Since acquiring an Anova sous-vide cooker, it has become an essential component of my weekly cooking routine. Their marketing materials show the device being used in any large pot you probably already have. This is fine for occasional use, but since I use the device frequently I started looking for a dedicated vessel.
A dedicated vessel also lets you cook a larger quantity of food, or something awkwardly large like a rack of ribs. You can buy a pre-built container but it costs $70 and is not insulated. So I decided to build a simple dedicated container that was semi-insulated, so that it would be energy efficient when cooking ribs for 48 hours.
What you’ll need
|SAMLA box (with lid) from IKEA||$3|
|Cheap blanket (x2)||$4|
|Small plastic clamps (x2)||$2|
- A reasonably powerful power drill
- 60mm hole saw bit – You’ll want this to match the diameter of your sous-vide unit as closely as possible so that it fits in snugly. My Anova unit (original version) needed a ~62mm hole, so I used a 60mm bit and sanded it down until it fit. If you are using a newer version, check the diameter of your unit.
- Hack saw – To make cuts between the circular hole and the edge of the plastic lid.
- Sandpaper – To smooth any uneven plastic edges.
How to build it
Glue a support to the box
The lip of the SAMLA box is a bit flimsy, so you’ll probably want to glue something on to reinforce it. I used a a transluscent plastic bag clip that was nearby in the kitchen. You’ll want to do this first, since this affects the position of the clamp, which determines where you should drill the hole in the lid.
Cut a hole in the lid
- Attach the sous-vide clamp to the container and mark the center of the hole on the plastic lid.
- Attach the lid firmly to the box, and use the hole saw attachment on a drill to make a cut at the marked point.
- Use the hacksaw to extend the cuts from both sides of the hole to the edge of the lid.
- Use sandpaper to slightly enlarge the hole until it fits your Anova device, and also to smooth off any rough edges from the hacksaw.
Wrap with towels
- Fold the towels into long thin strips.
- Wrap one snuggly around the sides and use plastic clamps to attach at the back
- Fold the other in such a way that it covers the entire lid, tucking around sous-vide clamp.

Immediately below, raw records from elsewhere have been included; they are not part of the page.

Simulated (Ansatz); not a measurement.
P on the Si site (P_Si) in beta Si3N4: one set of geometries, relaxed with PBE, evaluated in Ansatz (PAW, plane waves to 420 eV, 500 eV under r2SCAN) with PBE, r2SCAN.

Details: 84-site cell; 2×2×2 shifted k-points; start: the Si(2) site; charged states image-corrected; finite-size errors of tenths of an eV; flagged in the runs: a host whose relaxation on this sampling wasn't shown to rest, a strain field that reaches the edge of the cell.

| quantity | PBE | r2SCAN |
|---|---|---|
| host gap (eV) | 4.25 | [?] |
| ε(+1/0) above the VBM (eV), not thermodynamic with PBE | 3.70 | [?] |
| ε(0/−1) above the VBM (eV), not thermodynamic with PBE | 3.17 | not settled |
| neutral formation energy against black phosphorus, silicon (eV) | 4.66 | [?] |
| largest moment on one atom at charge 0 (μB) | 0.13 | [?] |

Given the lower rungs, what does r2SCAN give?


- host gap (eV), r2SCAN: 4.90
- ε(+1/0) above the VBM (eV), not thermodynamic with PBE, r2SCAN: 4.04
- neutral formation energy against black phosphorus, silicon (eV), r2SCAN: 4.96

I tried two ways shown below to fold the top blanket. A simple square fold (left) looks nicer, but it leaves the lid around the sous-vide unit itself uninsulated. Folding a long thin towel (right) to cover the entire lid looks a bit messier, but is more energy efficient (~10 watts).
For even larger cooks
If you are cooking something even larger (or a large quantity for a dinner party) you can also buy the larger 6-gallon SAMLA box which uses the same size lid.
If I were doing this again from scratch, I would probably opt for the newer IKEA 365+ tupperware containers. The lid is more securely attached than the SAMLA, so you could do just the hole saw cut and let the sous-vide unit hang down from the lid. This would save you from doing the hacksaw cut to accomodate the Anova clamp, which was annoying to do and probably results in worse energy efficiency.
I ran a series of tests using a TP-Link Kasa Smart Plug to measure energy expenditure. For each test, I brought 7L of water up to 66°C and then started measuring after the water reached temperature.
Wrapping the container in blankets is a bit annoying (and ugly) but it uses less than half the energy as when unwrapped. If you are doing long multi-day cooks, it is definitely worth making sure your container is insulated. For example, a 48-hour cook without towels would take 7.2 kW, whereas it would only take 2.9 kW with the towels.